OpenDOAR Tools for Dummies, Peter Millington
DEMOS in Weston 1/Catering Room

This demonstration will cover the OpenDOAR Application Programmers' Interface (API) - Showing various ways in which the API can be used to extract data from OpenDOAR and re-purpose it in third party websites and as an offshoot how OpenDOAR charts can be similarly re-purposed.  In addition using the OpenDOAR Policy Tool with EPrints.org software this demonstration will show how easy it is to use the Policy Tool to generate a "Policies" web page for an EPrints repository, and also to add the policies to the EPrints configuration file for the OAI-PMH 'Identify' function.
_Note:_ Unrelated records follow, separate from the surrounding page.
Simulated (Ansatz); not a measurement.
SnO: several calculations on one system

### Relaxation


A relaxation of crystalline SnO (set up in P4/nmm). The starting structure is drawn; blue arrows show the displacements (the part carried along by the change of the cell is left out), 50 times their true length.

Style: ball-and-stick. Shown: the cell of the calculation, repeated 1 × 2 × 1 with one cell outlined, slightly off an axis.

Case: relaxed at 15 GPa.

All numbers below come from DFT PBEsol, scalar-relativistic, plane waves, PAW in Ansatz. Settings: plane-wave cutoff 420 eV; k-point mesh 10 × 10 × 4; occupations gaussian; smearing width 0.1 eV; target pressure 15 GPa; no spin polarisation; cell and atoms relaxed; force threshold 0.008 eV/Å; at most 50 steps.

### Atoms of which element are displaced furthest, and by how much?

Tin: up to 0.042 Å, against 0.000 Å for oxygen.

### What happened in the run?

Les Carr, EPrints3, IRS, IRRA
DEMOS in Weston 1/Catering Room

This demonstration will highlight three major outputs from the EPrints team at Southampton. The first is the new EPrints repository software, Version 3. The second is the approach to usage statistics that has been developed by the IRS project, whereby services (such as analysis and graphical display) can be based on statistics harvested from institutional or other repositories using either EPrints or DSpace. The third is the work undertaken to configure both EPrints and DSpace to enable them to support institutions' RAE 2008 submission.

Preserv project, PRONOM-ROAR, Steve Hitchcock
DEMOS in Weston 1/Catering Room

Preserv is investigating preservation services for repositories. A primary requirement in preservation planning that growing repositories will need to undertake is to be able to identify definitively the formats of objects stored. One tool to do this is PRONOM-DROID (PRONOM is an online registry of technical information; DROID is a downloadable file format identification tool) from the National Archives, a partner in the project. Using PRONOM-DROID the Preserv project has produced format profiles of over 200 repositories that use DSpace and EPrints software, presented through an interface that has been added to the widely used Registry of Open Access Repositories (ROAR). The demonstration will show how to use this service, PRONOM-ROAR, to find out about your repository's profile and to understand the implications for preservation.